It’s a big ask for an audience to spend an entire film in the company of an imposter. When the imposter in question falsely claimed to be a survivor of a Nazi concentration camp, the filmmakers could appear at best foolhardy, or at worst, masochistic. And yet, the true story of Enric Marco – whose fabrications caused a major scandal in Spain in 2005 – is a compelling watch, not least due to a sensational, Goya award-winning performance by Eduard Fernández. Despite some rather plodding storytelling and a nagging ambiguity about Marco’s motivations, Fernández’s tour de force makes for an impressive character study of a warped individual.

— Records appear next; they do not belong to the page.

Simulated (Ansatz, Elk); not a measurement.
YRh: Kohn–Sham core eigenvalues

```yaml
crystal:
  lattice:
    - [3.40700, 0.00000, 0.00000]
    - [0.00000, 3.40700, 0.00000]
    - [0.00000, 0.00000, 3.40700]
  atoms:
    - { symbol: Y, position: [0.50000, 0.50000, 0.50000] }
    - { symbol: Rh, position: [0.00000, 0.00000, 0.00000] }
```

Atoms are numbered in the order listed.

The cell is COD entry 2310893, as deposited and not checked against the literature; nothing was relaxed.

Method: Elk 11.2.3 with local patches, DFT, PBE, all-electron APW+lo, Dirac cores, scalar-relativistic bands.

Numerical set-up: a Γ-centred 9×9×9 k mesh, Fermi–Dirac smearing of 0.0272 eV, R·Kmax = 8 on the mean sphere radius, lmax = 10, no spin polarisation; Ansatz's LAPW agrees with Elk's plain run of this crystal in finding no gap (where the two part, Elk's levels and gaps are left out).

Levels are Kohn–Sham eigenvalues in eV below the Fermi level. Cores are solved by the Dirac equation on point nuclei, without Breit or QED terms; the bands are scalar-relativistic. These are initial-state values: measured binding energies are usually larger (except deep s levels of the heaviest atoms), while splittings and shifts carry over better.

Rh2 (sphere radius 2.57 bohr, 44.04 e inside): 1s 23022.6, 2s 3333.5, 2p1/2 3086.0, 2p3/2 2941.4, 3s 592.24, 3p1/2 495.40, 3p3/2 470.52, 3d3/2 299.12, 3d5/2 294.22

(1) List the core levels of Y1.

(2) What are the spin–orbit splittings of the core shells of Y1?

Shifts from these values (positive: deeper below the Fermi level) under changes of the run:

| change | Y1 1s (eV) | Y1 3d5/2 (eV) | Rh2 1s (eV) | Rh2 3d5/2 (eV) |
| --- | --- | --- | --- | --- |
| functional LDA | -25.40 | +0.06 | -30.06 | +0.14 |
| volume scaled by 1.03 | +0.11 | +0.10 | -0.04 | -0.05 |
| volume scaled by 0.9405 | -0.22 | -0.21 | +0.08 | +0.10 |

Trade unionist Enric Marco becomes a household name in Spain as an advocate for the remainder of the 9000 Spaniards imprisoned by the Nazis. Most of these had fled Spain as Franco seized power and were captured while fighting for the French. At the end of the war, the Falangist regime refused to repatriate them, effectively leaving them stateless. Marco claims to have been interred at the Flossenbürg camp, and his affable personality and gift for spirited oratory leads to him becoming a sought-after figure for lectures, school visits, and memorial events. Eventually he becomes the president of the Amical de Mauthausen, an organisation lobbying for recognition for victims of Nazi war crimes. At the same time, his lies are closing in as sceptical journalist Benito Bermejo (Chani Martín) begins to pull at the threads of Marco’s inconsistent tales.
Aitor Arregi and Garaño’s film is never anything but open about Marco’s position as a liar. Right from the Contempt-echoing opening featuring a clapperboard introducing a take from the film itself, the artifice is highlighted. A recurring motif of Marco dying his bristling moustache further emphasises this. What is ambiguous is whether Marco was a fantasist with a really twisted case of FOMO, or whether there was a more calculating sociopathy at work. It’s a question the film never really gets to grips with, partly because Marco himself proved himself a blustery, slippery character right into his great old age.
What isn’t in doubt is the performance at its centre. Eduard Fernández had already showed his quality during ESFF in another true story, The 47, but you can see why Marco has nabbed him the gong. Even though you know he’s a charlatan, Fernández cuts an engaging, frequently sympathetic. Part of that is spending so long with Marco as the focal point, but there’s a certain twinkle to Marco that makes it more than credible that he was feted by various governments and political groups. With just a small adjustment in ideology, he’d have made a ‘fine’ populist politician.
Ultimately, the film works as the net closes in, and there’s undoubted satisfaction in waiting for Marco to get his comeuppance. Yet, with the motivations for his deceptions seemingly buried with the man, despite speculation from various articles and a novel, there’s a slight void at its heart. Thanks to the central performance it’s always compelling yet one of the lasting impressions is frustration.